Why This Matters: ASC’s Cultural Leadership Training program develops emerging leaders into productive volunteers and board candidates for arts and culture organizations in Mecklenburg County.
By Bernie Petit
ASC Cultural Leadership Training program graduate Dylan Brown joined the board of directors of Charlotte Art League in 2017 at a pivotal moment.
“I was brought on in June, got married in July that year and when I came back from my honeymoon, I got the email saying (Charlotte Art League’s) lease is up,” he said.
Redevelopment forced the nonprofit art gallery and studio space to leave its home in Charlotte’s South End, where it had been for more than two decades. It settled into its new home in NoDa – as anchor tenant of the Station House mixed-use development on East Sugar Creek Road, along the Blue Line light rail extension – in October 2018.
The move allowed Brown, who works for Barringer Construction, to use his professional expertise to navigate the cultural organization through the transition by helping Charlotte Art League anticipate and minimize costs associated with the move.

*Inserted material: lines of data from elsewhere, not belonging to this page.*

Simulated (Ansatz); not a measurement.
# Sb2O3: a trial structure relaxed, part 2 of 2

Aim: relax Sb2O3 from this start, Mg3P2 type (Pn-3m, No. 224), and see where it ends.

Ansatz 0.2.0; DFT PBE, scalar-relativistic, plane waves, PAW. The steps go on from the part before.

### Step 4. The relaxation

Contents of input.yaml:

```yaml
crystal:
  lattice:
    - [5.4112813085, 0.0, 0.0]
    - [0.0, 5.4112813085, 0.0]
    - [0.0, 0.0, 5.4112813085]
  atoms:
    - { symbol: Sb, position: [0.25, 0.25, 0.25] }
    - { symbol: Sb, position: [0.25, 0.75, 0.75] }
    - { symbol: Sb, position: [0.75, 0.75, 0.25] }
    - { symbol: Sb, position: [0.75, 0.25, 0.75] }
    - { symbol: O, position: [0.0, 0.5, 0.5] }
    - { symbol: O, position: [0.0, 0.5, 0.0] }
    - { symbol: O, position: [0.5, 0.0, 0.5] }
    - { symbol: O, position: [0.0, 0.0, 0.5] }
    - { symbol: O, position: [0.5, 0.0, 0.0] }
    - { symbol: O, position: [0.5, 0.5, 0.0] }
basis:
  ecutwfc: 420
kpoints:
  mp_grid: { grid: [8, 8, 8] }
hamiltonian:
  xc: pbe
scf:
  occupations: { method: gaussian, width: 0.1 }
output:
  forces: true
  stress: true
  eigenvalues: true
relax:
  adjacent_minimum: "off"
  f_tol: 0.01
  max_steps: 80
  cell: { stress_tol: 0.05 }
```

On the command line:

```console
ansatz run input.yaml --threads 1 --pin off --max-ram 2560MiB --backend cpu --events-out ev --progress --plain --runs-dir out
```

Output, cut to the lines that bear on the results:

“We were moving and had no experience in the commercial real estate world, how to up-fit a building or even what to look for while visiting potential new homes,” said Charlotte Art League Executive Director Cindy Connelly. “Because of his knowledge of building codes, actual hands-on construction and the patience of a saint, we accomplished as much as we have today.”
ASC’s Cultural Leadership Training (CLT) program, designed to develop emerging leaders into productive volunteers and board candidates for arts and culture organizations in Mecklenburg County, prepared Brown to assume a leadership position early in his board tenure.
“I don’t think you can ask for much better than what was provided in the CLT program,” Brown said. “I think people that go through the program come out with a new understanding of what it actually is like to be on a board and can understand clearly the reward and impact it can have on a community.
“You get a new vision of what the needs are out there. You can see the desperate need for really good volunteers and specifically really good board members to help grow the arts in the city.”
During the nine-month, hands-on training program, participants visit local arts, science and history organizations for a behind-the-scenes look at their operations and learn the financial and legal obligations of board membership, fundraising, advocacy and board and staff relations.
At the conclusion of the program, sponsored by Parker Poe Adams & Bernstein LLP, graduates are placed in board or leadership roles with local arts and culture organizations.
More than 400 CLT graduates have moved on to serve cultural organizations since the program was established in 2005.
“I feel the leadership program gives these potential leaders the tools they need to be valuable assets to any board lucky to have them,” Connelly said.
Brown said his company connected him to the program and sponsored his CLT fees.
“The mindset has always been if there is no community, there is no business, so the stronger our neighbors are, the stronger our friends and family are, the stronger our business will be,” he said. “That’s very deep-rooted in the culture of Barringer.”
Being on the board of a cultural nonprofit not only allows Brown to develop leadership skills that translate to any industry, but it’s helped him expand his network.
“My most rewarding feeling,” he said, “has been being able to make new friends with people that I never would have encountered otherwise.”